3. Avoid exoticising

Maybe it’s your first time writing about Jews of Color. Maybe you’ve been enraptured by the story of Ethiopian Jews who were airlifted to Israel in the 90s. Maybe you’ve been studying the Jewish communities of India. And that’s all well and good, but Jews of Color aren’t exotic specimens for examination, we’re people. Just like you.

4. Don’t try to figure out “when” we “became” Jewish

“Did you convert?”
“Did you convert for (name of partner)?”
“Do you know X, they converted?”
“Do you know X, they’re Asian.”
“Was your father Jewish?”
“Were you adopted?”
“Are you Ethiopian?”
“What’s your story?”
These are just a sample of statements that Jews of Color are used to hearing. And it’s unfortunate that we know that we’ll always hear them.
Writing a piece about Jews of Color from the perspective that all Jews of Color have converted, or assuming that there is some “reason” that we are Jewish discounts the many Jews of Color who are Jews because we were born Jews. If you wouldn’t open an interview with a white Jew with the question; “Tell me about your journey to Judaism,” then don’t ask that of a Jew of Color.

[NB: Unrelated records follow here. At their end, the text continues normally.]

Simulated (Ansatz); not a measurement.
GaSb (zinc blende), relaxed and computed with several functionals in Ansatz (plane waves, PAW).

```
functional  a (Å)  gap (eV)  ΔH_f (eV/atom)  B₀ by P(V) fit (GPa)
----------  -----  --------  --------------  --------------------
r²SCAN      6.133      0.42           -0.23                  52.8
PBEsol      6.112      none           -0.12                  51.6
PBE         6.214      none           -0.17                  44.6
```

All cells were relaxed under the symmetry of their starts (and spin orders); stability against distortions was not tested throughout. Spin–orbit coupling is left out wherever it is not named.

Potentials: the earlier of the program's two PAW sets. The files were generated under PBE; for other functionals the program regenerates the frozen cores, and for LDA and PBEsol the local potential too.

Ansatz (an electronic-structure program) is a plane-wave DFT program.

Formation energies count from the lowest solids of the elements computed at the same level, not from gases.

5. Don’t allow your perspective as a non-Jew of Color distort the writing or reporting

In the United States White Ashkenazi normativity is pervasive in Jewish culture. I say this with the realization that many Jews of Color, myself included, are Ashkenazi Jews. And while this is true, many of us bring to our Judaism our black American roots through food, music, and traditions. We bring our Latin roots, our Asian roots, our Indian roots … you get the point. Sometimes these roots aren’t seen as “Jewish” simply because they are not what is the norm in European Ashkenazi Jewish Culture. And that’s okay.

6. Don’t lump together Jews of Color in America with Jews from other countries

If you’re not reporting about Jews in Ethiopia (or China, or India or Uganda, etc.) There’s no need to talk about those communities in relation to all Jews of Color.
This speaks a bit to point #3. There are so many Jews of Color across the globe and in the farthest reaches of the world. In fact, it has been suggested that you can find Jews on every continent except Antarctica. To place Jews of Color vis-a-vis Jews of (Blank) assumes there’s a “reason” behind someone who is, say, Black and Jewish.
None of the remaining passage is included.